Technically a stock market index has to fall by at least 20% to be labelled a bear market. And to place this in context following the onset of the GFC in 2008, stock markets did enter brief bear market phases in 2010 and 2011 (which corresponded with the VIX reaching 50 on both occasions). And then there was the major bear market that occurred in 2008 when most stock market indices lost up to 50% to 60% and the VIX maxed out at around 90 – which was an historical record. 

The falls this year have been very subdued by comparison, but the sentiment and pessimism in my opinion, have been on a par, perhaps even worse than that witnessed in previous years. We are of the opinion that the corrective phases that have occurred each year since the GFC, are the equivalent of aftershocks occurring after the main “earthquake”. Not to discount present day issues in Europe, the US and China, but I see markets continuing to climb a wall of worry for the next few years, but with the indices moving higher. 

The rogue wave or secondary crash that many experts and economists are forecasting will occur in the future may well prove to be an ‘illusive mirage’. Markets have been conditioned to expect a pessimistic, bearish scenario playing out and this has lead to stocks becoming extremely cheap and bonds overvalued.For the value investor, today’s environment is robust in that the quality companies with top line revenue growth, sound business models are easier find – and cheaper to buy. These are challenging times but therein lies the opportunity for those prepared to face the widely pervasive fear.

 Monday’s pause was constructive in my view as investors continued to reflect on the positive action taken in Europe. Whilst not delivering everything that Europe needs, the summit was definitely a step in the right direction and provided the first evidence of a Germany now willing to compromise. Self preservation is a powerful motivation and Germany has but few options in my view but to shoulder more responsibility and take the necessary steps if the euro is to be preserved. 
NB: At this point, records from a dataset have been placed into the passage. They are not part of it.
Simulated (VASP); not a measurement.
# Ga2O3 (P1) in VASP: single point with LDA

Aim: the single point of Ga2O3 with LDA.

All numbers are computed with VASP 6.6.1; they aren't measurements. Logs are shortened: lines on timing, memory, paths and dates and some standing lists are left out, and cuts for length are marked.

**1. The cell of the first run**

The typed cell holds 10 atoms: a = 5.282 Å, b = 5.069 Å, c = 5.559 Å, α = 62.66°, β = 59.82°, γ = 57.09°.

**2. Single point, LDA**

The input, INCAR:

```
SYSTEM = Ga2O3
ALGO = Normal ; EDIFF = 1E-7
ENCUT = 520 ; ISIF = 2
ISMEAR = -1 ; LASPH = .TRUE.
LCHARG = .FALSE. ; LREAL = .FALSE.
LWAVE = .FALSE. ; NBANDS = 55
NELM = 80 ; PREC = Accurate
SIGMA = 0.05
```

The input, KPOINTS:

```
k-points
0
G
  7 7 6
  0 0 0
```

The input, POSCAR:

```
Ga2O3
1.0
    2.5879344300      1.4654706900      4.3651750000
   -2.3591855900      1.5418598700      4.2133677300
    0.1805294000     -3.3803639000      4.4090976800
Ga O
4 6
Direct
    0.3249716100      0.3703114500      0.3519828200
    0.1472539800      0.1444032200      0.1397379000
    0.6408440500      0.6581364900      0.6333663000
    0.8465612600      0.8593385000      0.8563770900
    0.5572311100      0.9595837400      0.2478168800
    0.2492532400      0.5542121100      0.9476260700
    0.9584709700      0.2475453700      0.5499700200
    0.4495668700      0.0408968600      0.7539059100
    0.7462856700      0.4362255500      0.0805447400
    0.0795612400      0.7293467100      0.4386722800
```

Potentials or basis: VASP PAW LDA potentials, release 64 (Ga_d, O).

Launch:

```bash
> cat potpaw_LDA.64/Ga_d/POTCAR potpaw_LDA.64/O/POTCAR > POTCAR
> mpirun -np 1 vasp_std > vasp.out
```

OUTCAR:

Key bourses in Europe were all up by at least 1.25% on Monday with many pushing up towards two month highs. The Euro Stoxx index has rallied sharply since early July, and remains well above the lows seen in 2009 and 2011 – and this is yet again more evidence that Europe and the global economy are not about to fall into the abyss. 

Tensions in the euro bond market are also dissipating, with Italian 2 year bonds firming in price again as two year yields fell to a 7 week low of 3.26%. It was also telling that the cost of insuring against default on European corporate and sovereign debt fell to the lowest in two months. 

The US indices recovered back to par after losing ground intraday on weaker than expected manufacturing data. However the pervading optimism that EU leaders remain on the right track would appear to be dominating sentiment currently. 

The conflicting data on the state of the US economy was in evidence again today with the Institute for Supply Management’s manufacturing index falling to 49.7 in June, showing contraction for the first time in almost three years and trailing the median economist estimate of 52. Again if anything providing further evidence that the Fed will need to provide a bias towards loosening. Perhaps this is what the chart below is telling us… 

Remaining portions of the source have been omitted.